This story was originally published at Dal.ca
Dalhousie kicked off a new era of ocean and climate research last Friday (May 12) at the official launch of Transforming Climate Action, a Dal-led research program that aims to make Canada a global leader in climate science, innovation, and solutions by taking an ocean-first approach to the fight against climate change.
The event, hosted at Dalhousie’s Steele Ocean Science Building, gathered government partners, representatives from across the research program’s three partners institutions — Université du Québec à Rimouski, Université Laval, and Memorial University — private- and public-sector collaborators, and researchers who comprise some of the more 170 scholars contributing to the historic undertaking.
In his opening remarks, Dr. Frank Harvey, Dalhousie’s acting president and vice chancellor, expressed his admiration for the broad coalition of contributors who came together to make the research program a reality.
"One of the most remarkable aspects of Transforming Climate Action is its collective approach, reaching across academic disciplines, provinces, institutions, and languages, and guided by Indigenous values and Traditional Knowledges," said Dr. Harvey.
"This project will solidify our nation as a leader in ocean carbon capture. It will benefit Canadians through knowledge mobilization, advancing public policy, collaboration, entrepreneurship, and the commercialization of research to support economic growth and social innovation."
Watch a recording of the event above. Remarks begin at 11:25.
Transforming Climate Action was made possible by a historic $154-million investment from the Canadian Government through the Canada First Research Excellence Fund (CFREF) – the largest research grant ever received by Dalhousie. This funding is part of a $1.4 billion investment in support of 11 large-scale research initiatives announced by the Honourable François-Philippe Champagne, Minister of Innovation, Science and Industry, on April 28. CFREF grants empower Canadian universities to leverage their research strengths and attract capital and world-class talent.
"The Government of Canada is proud to help postsecondary institutions and their researchers making breakthrough discoveries. The team here at Dalhousie is undertaking important work in our understanding of oceans and their role as carbon pumps. The results of this initiative will help inform Canada’s climate action to build a cleaner and greener future," said Andy Fillmore, Member of Parliament for Halifax and Parliamentary Secretary to the Minister of Innovation, Science and Industry.

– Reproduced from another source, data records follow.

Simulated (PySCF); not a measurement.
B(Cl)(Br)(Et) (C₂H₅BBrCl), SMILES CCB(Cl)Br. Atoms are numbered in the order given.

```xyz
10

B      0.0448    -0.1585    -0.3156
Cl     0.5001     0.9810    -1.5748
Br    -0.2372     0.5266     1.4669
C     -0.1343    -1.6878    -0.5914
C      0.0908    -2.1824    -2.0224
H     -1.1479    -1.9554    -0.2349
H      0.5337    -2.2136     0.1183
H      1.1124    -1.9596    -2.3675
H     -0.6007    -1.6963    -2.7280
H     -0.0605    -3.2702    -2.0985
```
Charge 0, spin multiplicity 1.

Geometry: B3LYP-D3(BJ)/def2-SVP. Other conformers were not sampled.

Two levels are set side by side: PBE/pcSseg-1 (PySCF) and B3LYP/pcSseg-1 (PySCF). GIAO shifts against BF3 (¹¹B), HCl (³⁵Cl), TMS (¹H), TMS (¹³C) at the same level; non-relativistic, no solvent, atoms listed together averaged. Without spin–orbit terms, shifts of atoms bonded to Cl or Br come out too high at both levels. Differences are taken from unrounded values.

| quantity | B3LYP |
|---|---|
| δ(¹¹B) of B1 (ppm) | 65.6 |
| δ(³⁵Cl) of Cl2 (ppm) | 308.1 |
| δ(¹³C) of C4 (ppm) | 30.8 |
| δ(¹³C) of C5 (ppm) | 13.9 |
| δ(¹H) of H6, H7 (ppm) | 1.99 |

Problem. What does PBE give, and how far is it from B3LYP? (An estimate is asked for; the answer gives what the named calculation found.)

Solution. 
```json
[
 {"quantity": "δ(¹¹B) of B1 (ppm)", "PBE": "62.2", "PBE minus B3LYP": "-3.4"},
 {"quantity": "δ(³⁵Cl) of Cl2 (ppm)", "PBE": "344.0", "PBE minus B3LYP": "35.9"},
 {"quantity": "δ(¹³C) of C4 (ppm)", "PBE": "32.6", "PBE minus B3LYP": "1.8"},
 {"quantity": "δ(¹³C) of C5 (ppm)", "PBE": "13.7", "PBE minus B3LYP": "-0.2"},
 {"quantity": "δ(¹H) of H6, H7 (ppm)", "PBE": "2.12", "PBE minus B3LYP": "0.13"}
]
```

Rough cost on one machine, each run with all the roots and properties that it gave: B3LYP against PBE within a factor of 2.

The event was emceed by Dr. Alice Aiken, Dalhousie’s vice president research and innovation, who noted that Transforming Climate Action will link the partner institutions in an ambitious "effort to focus the world’s attention and energies on the primary importance of the ocean in determining climate policy and solutions."
"Together," she said, "we will shift the global discourse and become leaders in the transformation of climate action."
In his remarks, the Honourable Sean Fraser, Minister of Immigration, Refugees and Citizenship and MP for Central Nova emphasized the urgency for the research program by highlighting recent climate-related emergencies experienced by Canada. He also made a connection between the need to act and economic benefits that will result from the innovations and technologies that spinout of Transforming Climate Action in collaboration with blue economy enterprises in Nova Scotia.
"The reality is that we won’t just benefit from reducing the risks of climate change to our communities, it’s going to create economic opportunities. We have companies in this province that are leading the world when it comes to emissions technology or carbon capture technology," he said. "This is a moment to be proud as people who are part of a trend in the province of Nova Scotia who are embracing the economic opportunity presented by climate change."
To help illuminate the ambitions behind Transforming Climate Action, Dr. Anya Waite, scientific director of the research program, Dalhousie’s associate vice president (ocean), and leader of Dalhousie’s Ocean Frontier Institute (OFI) facilitated two expert panels.
The first focused on the potential for economic development. The second addressed the research to be pursued, touching on the program’s key themes of reducing uncertainty around the ocean’s central role in cooling the warming planet; mitigating climate change by enhancing the ocean’s natural ability to remove carbon from the atmosphere; and building just and equitable adaption strategies through community engagement and education.
Dalhousie data scientist Dr. Mike Smit, who co-led the CFREF grant proposal with Dr. Waite in his capacity as deputy scientific director of OFI, joined the panel to discuss the research program’s Transformation Accelerators. Dr. Smit, who is also acting dean of the Faculty of Management, described how the Accelerators are designed to ensure discoveries are translated into tangible benefits by offering researchers support and expertise in the fields of innovation and commercialization, policy, education and decolonization, and data management.Accelerators, Dr. Smit said, are the high-speed rail lines of the research program, adding "The work that's happening on the climate crisis doesn't have time to ripple gently outward, we need to put this on a high-speed train and send it right to where it needs to be, to have the right impact at the right time."